I wrote my first book when I was seven. It was about a young witch, who lived in a tree with her grandmother - all of which I stole directly from the book I had been reading. This post isn't about plagiarism, but about the fact that for the first time in my life a book had done more than entertain, it had inspired me to act. When I finished that first book, after forty-five minutes or so, I was crushed. I had only written three chapters, and I knew I needed ten or twelve. To make things worse, only one of the chapters was longer than a single paragraph (this was before I had read any Faulkner and knew a paragraph could be a chapter.) I threw that first book away because it was clear to me that I would never be a writer.
But I never stopped reading, and I kept getting inspiration to tell my own stories. In college, I took every creative writing class that Ohio State offered, and learned about narrative and pacing and story arcs and improved, but when I left I still struggled with any form longer than ten thousand words. I stopped writing again, immersed in work and raising a family for a decade.

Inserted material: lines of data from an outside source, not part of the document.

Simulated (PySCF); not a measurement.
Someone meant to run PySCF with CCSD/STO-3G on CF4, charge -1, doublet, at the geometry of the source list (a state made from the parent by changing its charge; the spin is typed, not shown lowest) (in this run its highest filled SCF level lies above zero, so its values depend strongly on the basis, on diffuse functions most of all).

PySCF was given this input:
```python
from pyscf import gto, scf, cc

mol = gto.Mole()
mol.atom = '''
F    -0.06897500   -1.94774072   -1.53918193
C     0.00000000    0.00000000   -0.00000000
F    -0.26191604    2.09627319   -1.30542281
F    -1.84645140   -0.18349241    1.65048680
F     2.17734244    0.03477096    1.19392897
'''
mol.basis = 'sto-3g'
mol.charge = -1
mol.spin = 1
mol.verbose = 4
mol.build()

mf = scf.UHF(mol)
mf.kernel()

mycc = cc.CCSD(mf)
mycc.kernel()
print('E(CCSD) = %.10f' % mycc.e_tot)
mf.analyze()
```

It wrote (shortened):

But I never stopped reading, and I never stopped getting inspiration to tell my own stories. It wasn't until I returned to grad school, at the age of thirty-four, to write the Master's thesis I had never started, that I had a breakthrough. Having been out of grad school for a decade, I first had to petition to return. That part was easy, but by then the English department at Ohio State had stopped allowing students to write a Master's thesis, instead forcing all candidates to take the comprehensive examination. I pled my case (I'd fulfilled all curricular requirements for graduation except the thesis, and I'd be forced to start over if I had to sit for the comprehensive exam) and was given permission. By investing a year in a long form manuscript that was as far from fiction (I hope!) as I could get, I learned about form, about pacing, about structure. I learned how to let a narrative unfold, and how to follow where it went rather than forcing it to go where I wanted. Not only did I breakthrough the inhibitions that were keeping me from getting to a novel, I also have the joy of creating the last Master's thesis published by the English department at The Ohio State University!
That didn't turn me into a writer, however. More than twenty years of getting up at 4am every day and writing is what turned me into a writer. Years of feedback from qualified readers turned me into a writer. Getting beyond my ego and the belief that I knew what I was doing turned me into a writer. And accepting that I needed the help of a world of other people turned me into a published writer.